Sunday, September 27, 2015

Calling All Nostradamites

Pejoratives, I suppose, are inevitable when anyone takes a firm position on an issue. For example, the case of the "prophecies" of Michel de Michel de Nostredam, popularly known as Nostradamus. Those who take his prophetic quatrains seriously are dismissed as Nostradamites. 

On the other hand, there are those who take such a cut-and-dried skeptical position about Nostradamus, preferring to "debunk" rather than seriously weigh the words of the old magician and astrologer - and this because, according to their worldview, such things are impossible to begin with - they often catch a lot of flak.

So I wondered: is there a middle ground between being a Nostradamite or a hidebound Nostradamus skeptic?

So much friction has resulted from debates over whether Nostradamus was using an anagram (Pau, Nay, Loron) to refer to Napoleon, called out Louis Pasteur by name or was simply referring to an unknown priest or "pastor," used the noun Hister to refer to the Danube River or the notorious madman Adolph Hitler, among many interesting things, that I believe something has been lost here.

The suggestions of the Nostradamites are often no more strained than the some of the explanations offered by the skeptics.

However, I also feel those who sincerely feel Nostradamus was a prophet have stuck out their necks so far and so often that they have done considerable harm to their cause. This is especially true when they attempt to use the prophecies to foretell the future.
The number one response from the skeptics is: How come it is only after the fact that the alleged prophecies can be understood?

Can that challenge be met by those who take Nostradamus seriously?

What if something like the Jewish pesher hermeneutic were used on Nostradamus' quatrains? That is, for those unfamiliar with that method of interpretation, what if there were both a common meaning and at the same time a deeper, hidden meaning to be found?

The well-known skeptic of all things occult and paranormal James Randi wrote a book about the subject, The Mask of Nostradamus. In it he helpfully, in my opinion, provides some historical and cultural context for the old seer.

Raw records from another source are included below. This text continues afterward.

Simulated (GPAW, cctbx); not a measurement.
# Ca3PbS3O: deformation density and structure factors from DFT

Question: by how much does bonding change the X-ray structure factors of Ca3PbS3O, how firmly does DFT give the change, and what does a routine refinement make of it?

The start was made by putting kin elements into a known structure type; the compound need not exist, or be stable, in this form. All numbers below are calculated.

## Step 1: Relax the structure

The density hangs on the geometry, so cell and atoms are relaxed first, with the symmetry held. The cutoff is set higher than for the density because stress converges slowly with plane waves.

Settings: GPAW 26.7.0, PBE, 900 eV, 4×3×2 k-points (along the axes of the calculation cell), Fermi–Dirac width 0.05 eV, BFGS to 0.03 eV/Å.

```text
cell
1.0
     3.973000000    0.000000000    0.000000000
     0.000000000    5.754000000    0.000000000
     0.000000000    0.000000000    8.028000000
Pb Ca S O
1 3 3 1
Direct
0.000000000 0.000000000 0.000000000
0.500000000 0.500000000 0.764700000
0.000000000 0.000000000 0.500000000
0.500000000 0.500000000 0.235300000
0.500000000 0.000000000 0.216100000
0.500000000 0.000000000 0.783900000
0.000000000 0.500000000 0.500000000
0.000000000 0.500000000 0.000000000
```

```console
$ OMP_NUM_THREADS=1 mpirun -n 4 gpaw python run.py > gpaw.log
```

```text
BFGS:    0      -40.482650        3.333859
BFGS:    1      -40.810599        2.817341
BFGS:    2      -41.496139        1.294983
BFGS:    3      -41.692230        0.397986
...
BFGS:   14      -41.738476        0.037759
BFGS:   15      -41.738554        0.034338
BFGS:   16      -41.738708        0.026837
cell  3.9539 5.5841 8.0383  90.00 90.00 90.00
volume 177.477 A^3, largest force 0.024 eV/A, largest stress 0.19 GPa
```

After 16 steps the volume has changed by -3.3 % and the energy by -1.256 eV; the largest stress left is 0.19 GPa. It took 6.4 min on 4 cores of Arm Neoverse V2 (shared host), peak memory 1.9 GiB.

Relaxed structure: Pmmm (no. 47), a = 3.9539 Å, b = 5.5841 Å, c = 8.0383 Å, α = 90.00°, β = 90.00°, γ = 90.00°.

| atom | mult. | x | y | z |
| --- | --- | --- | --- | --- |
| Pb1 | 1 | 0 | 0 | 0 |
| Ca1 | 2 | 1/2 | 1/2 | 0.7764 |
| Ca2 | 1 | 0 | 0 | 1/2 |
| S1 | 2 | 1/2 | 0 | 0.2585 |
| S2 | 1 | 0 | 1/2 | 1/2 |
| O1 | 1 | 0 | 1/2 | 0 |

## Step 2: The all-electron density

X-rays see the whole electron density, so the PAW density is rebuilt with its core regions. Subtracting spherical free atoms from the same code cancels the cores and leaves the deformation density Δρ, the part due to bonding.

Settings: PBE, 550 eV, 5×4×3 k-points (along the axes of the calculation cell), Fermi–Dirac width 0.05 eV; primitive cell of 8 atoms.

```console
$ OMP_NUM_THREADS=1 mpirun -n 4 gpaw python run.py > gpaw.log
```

The question I feel has to be asked is, is that all there is to it? Could the so-called Nostradamites be employing pesher interpretations? That is, the Randian approach might be okay as a starting point, but might there be deeper, fuller meanings to be culled?

Perhaps so. But if so, we must be careful to be consistent in our approach. If we are dealing with pesher interpretation let us not make the mistake of pretending Nostradamus was speaking only to a distant future.

Think about it. If the present is understood so incompletely, how much more murky might visions from the future be? Might it then be the case that the deeper meaning is only fully comprehendible after the events have fully unfolded? Perhaps history is cyclical and there can be recurring fulfillments of visionary material.

It seems to me that World War ll brought a revival of interest in the prophecies of Nostradamus. MGM produced a little Nostradamus propaganda with a series of shorts on the subject produced by Carey Wilson (who also brought us Andy Hardy and Dr. Kildare). Wilson's first short in his Nostradamus series came out in 1938.
Finding Hitler and the rise of Nazism in Nostradamus seems to me to be pure pesher interpretation. Those same lines had been applied to other historical situations beforehand, naturally enough.

Perhaps the critics who find Nostradamus' quatrains vague and subject to numerous interpretations miss the point. Ancient wisdom seems to find a home among the more idealist minded people because it is always relevant.